The scientist redefining nutrition, food waste and food security with an upcycled fiber-rich sugar

The Supplant Company is rethinking sugar.

The oft-viewed culprit of many of the world population’s nutritional issues has been given a makeover, by upcycling fiber-rich, ‘prebiotic’ portion of crops typically discarded to sweeten cookies and chocolate created in collaboration with Chef Thomas Keller, the first and only American-born chef to hold three Michelin stars for his California restaurant The French Laundry.

Not only is Supplant sugar designed to break consumers’ reliance on cane sugar – the average American consumes around 17 teaspoons of added sugar a day – it is also addressing an issue that is easily overcome.

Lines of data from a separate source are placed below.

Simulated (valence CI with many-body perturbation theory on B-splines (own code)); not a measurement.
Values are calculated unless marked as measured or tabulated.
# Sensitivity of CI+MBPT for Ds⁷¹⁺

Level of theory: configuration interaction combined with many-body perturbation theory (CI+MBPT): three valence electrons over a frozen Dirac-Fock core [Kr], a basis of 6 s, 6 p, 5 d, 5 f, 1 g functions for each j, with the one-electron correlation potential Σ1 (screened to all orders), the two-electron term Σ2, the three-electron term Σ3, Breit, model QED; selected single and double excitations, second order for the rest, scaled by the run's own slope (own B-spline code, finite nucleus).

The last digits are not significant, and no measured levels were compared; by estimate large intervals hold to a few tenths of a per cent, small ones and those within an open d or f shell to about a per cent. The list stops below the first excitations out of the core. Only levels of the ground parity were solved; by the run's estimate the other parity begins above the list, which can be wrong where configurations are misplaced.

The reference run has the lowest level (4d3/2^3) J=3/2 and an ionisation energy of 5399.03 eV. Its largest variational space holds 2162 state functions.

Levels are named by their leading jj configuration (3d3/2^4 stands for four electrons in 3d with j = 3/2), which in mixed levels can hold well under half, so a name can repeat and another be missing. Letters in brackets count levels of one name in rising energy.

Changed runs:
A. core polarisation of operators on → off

As much as 40% of all food in America ends up wasted, worth more than $400bn each year. While much of that happens in the kitchen, “a big chunk happens before that,” ​said Dr Simmonds.

The food system trilemma

“What we call the food system trilemma is the way we think about the broad problems in the food system right now… [1] in terms of nutrition, which, of course, sugar is a major issue and has been an issue for a while… [2] sustainability, the people are recognising impact of the agricultural system … and [3] Food security or food equity: on a macro scale, we need 50% more food to feed the population of 2050 but we don’t have 50% more land, while on a micro scale, it’s the existence of ‘nutrient desserts’ – places where it’s quite hard to get good quality food,”​ said Dr Simmonds.

“These things are all interconnected and you really can’t set address one in a way that’s abstracted from the others; For example, if you have an innovation to make more nutritious food, but you do so at the expense of the total output of the agricultural industry.